Fig. 1 – Introduction to Redundant Arrays of Independent Disks
This Technology plays a vital role in storing large amounts of data while preserving Data Integrity. It helps in real-time data recovery when a hard drive fails. In other words, this technology either divides or duplicates the task of one hard disk between multiple disks.
This is done to create data redundancy in case of a drive failure. RAID Mode also called Raid level is set for different application requirements. E.g. when mode “RAID 0” is set, then the system splits the data evenly between two or more disks.
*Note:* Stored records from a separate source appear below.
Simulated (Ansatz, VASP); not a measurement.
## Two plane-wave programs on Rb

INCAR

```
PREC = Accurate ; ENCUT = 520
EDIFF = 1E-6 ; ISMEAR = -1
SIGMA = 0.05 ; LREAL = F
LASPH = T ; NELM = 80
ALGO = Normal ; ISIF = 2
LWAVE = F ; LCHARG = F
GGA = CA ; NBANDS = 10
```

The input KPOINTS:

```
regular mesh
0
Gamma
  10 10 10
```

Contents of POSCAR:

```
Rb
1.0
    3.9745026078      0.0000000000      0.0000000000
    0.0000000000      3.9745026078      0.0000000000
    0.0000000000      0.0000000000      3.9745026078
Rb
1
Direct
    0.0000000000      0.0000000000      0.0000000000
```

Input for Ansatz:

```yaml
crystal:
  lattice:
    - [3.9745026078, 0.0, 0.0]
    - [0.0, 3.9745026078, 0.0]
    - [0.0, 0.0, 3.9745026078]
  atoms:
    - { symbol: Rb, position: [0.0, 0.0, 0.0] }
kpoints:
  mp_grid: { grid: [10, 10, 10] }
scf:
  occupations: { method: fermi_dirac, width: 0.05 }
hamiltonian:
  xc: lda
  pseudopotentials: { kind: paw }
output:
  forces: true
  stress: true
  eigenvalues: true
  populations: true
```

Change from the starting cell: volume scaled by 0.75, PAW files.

Fig. 2 – Image of Redundant Arrays of Inexpensive Disks Configuration
RAID Configuration Levels
Different levels represent specific configuration of Disk Arrays. Only few configurations are practical for most of the processing systems. Hence RAID – 0 ,1,3,5 and 6 are discussed below.
- RAID – 0 (Non-Redundant Configuration)
- RAID – 1 (Mirrored Configuration)
- RAID – 3 (Bit-Interleaved Parity)
- RAID – 5 (Block-Interleaved Distributed-Parity)
- RAID – 6 (P+Q Redundancy)
RAID – 0 (Non-Redundant Configuration)
This is the fastest RAID mode which stripes the data onto each disk evenly. Data Striping refers to the distribution of data over multiple disks to make them appear as a single, large disk. This configuration offers best ‘Write’ performance and it does not employ redundancy at all. ‘Read’ performance is low in this configuration.
If one physical disk in the array fails, the data is lost. This type of configuration is preferred in super-computing environments where performance and capacity, rather than reliability are the primary concerns. Fig. 3 shows Non-Redundant Configuration where the Data is distributed evenly and striped across three disks.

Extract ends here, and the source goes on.